Skip to main content

Launch on On-premise Cluster

1: Bind the machines on Platform

Log into the platform, head to the GPU Cloud / GPU Hub / My Servers / Bind Server Page and copy the fedml login command:

OnPremDevices.jpg

SSH into your on-prem devices and do the following individually for each device:

Install the fedml library if not installed already:

pip install fedml

Run the login command copied from the platform:

fedml login 3b24dd2f****************206e8669

It should something similar as below:

(fedml) alay@a6000:~$ fedml login 3b24dd2f****************206e8669 -v dev

Welcome to FedML.ai!
Start to login the current device to the MLOps (https://tensoropera.ai)...

(fedml) alay@a6000:~$ Found existing installation: fedml 0.8.7
Uninstalling fedml-0.8.7:
Successfully uninstalled fedml-0.8.7
Looking in indexes: https://test.pypi.org/simple/, https://pypi.org/simple
Collecting fedml==0.8.8a156
Obtaining dependency information for fedml==0.8.8a156 from https://test-files.pythonhosted.org/packages/e8/44/06b4773fe095760c8dd4933c2f75ee7ea9594938038fb8293afa22028906/fedml-0.8.8a156-py2.py3-none-any.whl.metadata
Downloading https://test-files.pythonhosted.org/packages/e8/44/06b4773fe095760c8dd4933c2f75ee7ea9594938038fb8293afa22028906/fedml-0.8.8a156-py2.py3-none-any.whl.metadata (4.8 kB)
Requirement already satisfied: numpy>=1.21 in ./.pyenv/versions/fedml/lib/python3.10/site-packages (from fedml==0.8.8a156
.
.
.
.

Congratulations, your device is connected to the TensorOpera AI platform successfully!
Your FedML Edge ID is 201610, unique device ID is 0xffdc89fad658@Linux.Edge.Device

Head back to the GPU Cloud / GPU Hub / My Servers page on platform and verify that the devices are bounded to the TensorOpera® AI Platform:

OnPremDevicesBind.png

2: Create a cluster of your servers bounded to the TensorOpera® AI Platform:

Navigate to the Model Training / Cluster / Create Cluster page and create a cluster of your servers:

OnPremCluster.png

All your created clusters will be listed on the Model Training / Cluster page:

OnPremClusterList.png

3. Set up the fedml library

Install Python library for interacting with TensorOpera® Launch APIs.

pip install fedml

4. Create job.yaml file

Before launch any job, at first, you need to define your job properties in the job yaml file, e.g. workspace, job, bootstrap, etc.

Tip

The workspace folder is the folder where your source code for execution resides

For eg, below is the directory structure of hello_world demo:

❯ tree -l 2

/Users/alay/Desktop/FedML/example
├── hello_world
| ├── hello_world.py
| └── requirements.txt
└── job.yaml

directory: 1 file: 3

/hello_world contains all the source code including requirements.txt file which contains all the dependencies required to run the hello_world.py file.

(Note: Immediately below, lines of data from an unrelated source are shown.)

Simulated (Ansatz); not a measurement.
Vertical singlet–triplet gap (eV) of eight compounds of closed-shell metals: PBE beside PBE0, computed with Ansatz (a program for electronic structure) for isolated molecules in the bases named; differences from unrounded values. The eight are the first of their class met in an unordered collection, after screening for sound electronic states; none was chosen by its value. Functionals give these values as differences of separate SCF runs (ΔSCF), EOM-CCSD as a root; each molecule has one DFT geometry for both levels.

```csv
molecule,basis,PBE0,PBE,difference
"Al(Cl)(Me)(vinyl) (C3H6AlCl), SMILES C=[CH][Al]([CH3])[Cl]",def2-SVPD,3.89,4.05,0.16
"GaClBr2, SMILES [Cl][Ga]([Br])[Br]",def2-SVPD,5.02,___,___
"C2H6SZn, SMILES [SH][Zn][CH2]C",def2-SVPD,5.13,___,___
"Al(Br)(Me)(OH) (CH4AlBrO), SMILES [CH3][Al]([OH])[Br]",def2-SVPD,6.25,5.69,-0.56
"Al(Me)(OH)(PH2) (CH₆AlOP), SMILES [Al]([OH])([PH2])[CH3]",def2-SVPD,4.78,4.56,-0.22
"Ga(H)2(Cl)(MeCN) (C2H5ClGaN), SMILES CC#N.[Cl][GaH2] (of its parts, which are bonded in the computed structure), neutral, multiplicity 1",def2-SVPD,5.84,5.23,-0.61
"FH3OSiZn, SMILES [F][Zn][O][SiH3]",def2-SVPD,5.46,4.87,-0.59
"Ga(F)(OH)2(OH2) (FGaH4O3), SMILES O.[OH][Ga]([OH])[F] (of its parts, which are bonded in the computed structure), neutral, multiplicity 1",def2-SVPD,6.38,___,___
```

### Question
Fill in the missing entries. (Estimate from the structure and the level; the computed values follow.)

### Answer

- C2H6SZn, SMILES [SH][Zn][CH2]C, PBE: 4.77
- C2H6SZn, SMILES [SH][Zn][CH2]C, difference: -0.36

Hence, the job yaml file for this example would translate to:

job.yaml
# Local directory where your source code resides.
# It should be the relative path to this job yaml file.
# If your job doesn't contain any source code, it can be empty.
workspace: hello_world

# Bootstrap shell commands which will be executed before running entry commands.
# Support multiple lines, which can be empty.
bootstrap: |
pip install -r requirements.txt
echo "Bootstrap finished."


# Running entry commands which will be executed as the job entry point.
# If an error occurs, you should exit with a non-zero code, e.g. exit 1.
# Otherwise, you should exit with a zero code, e.g. exit 0.
# Support multiple lines, which can not be empty.
job: |
echo "Hello, Here is the launch platform."
echo "Current directory is as follows."
pwd
python hello_world.py

For more details and properties about the job yaml file, please refer to job yaml file.

5. Launch the job on your cluster:

All that is left to do to Launch a job to the On-prem Cluster is running following one-line command:

fedml launch job.yaml -c <cluster_name>

For our example, the command and respective output would be as follows:

fedml launch job.yaml -c hello-world

6. Run concurrent jobs on cluster.

You can run as many consequent jobs as you like on your cluster now. It will queue the jobs and by default run in the order of submission.